Hi, list!

I'm on Ubuntu 9.10 x64, Lua 5.1.4. List of installed rocks below.

We're debugging a concurrency bug in our code.

I'm still trying to build a minimal reproducible example, but I've
decided to post this early in case someone get an idea. Some psionic
debugging skills are required to read further. :-)

Info I give here is a bit vague, sorry. But I'm able to reliably
reproduce the bug. So, if any specific details are required, I should
be able to provide them.

1. I have a copas-based server with two commands:

PUT <channel> <data>

If there is client's connection subscribed to this channel (see
below), sends data to that connection immediately and unsubscribes
client.

Otherwise puts data to channel's FIFO queue.

FETCH <channel>

If channel's queue is not empty, gets front message and sends it to client.

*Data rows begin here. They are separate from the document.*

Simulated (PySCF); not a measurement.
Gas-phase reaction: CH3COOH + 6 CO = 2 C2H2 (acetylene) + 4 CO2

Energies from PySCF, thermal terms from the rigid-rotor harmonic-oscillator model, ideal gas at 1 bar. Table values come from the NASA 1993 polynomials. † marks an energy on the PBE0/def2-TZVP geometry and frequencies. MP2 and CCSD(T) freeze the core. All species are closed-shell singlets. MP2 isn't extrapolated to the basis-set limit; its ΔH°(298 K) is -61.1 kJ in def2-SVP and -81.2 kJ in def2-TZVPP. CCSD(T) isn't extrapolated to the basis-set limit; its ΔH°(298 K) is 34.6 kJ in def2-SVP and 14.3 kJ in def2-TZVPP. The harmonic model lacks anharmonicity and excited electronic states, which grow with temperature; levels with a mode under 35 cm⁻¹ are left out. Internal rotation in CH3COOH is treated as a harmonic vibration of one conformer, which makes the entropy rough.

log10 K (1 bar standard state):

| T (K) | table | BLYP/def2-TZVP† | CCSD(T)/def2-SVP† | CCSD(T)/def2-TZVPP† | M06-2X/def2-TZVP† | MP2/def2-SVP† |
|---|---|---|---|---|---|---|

Otherwise, subscribes client to the channel (storing its connection).

2. I've got a test case with three clients:

* One PUTs data into a channel (putter), closing and reopening
connection each time.
* Two others FETCH messages (fetchers). Fetchers fetch data from
channels in a loop. Fetchers use single connection without closing it.

After a time, either one of fetchers fails with error that its
connection was unexpectedly closed.

Debugging shows that connection is closed on the following scenario:

1. Fetcher subscribes to a channel, its connection is stored away.
2. After some time, putter sends PUT for the channel and closes the connection.
3. PUT handler detects that channel has subscibers, and sends data to
fetcher via stored connection.
4. PUT handler detects that connection was closed and exits from coroutine.
5. Copas code detects that coroutine exited and closes the connection.

The problem is that copas closes fetcher's connection instead of putters.

I've added some logging to copas code (attached).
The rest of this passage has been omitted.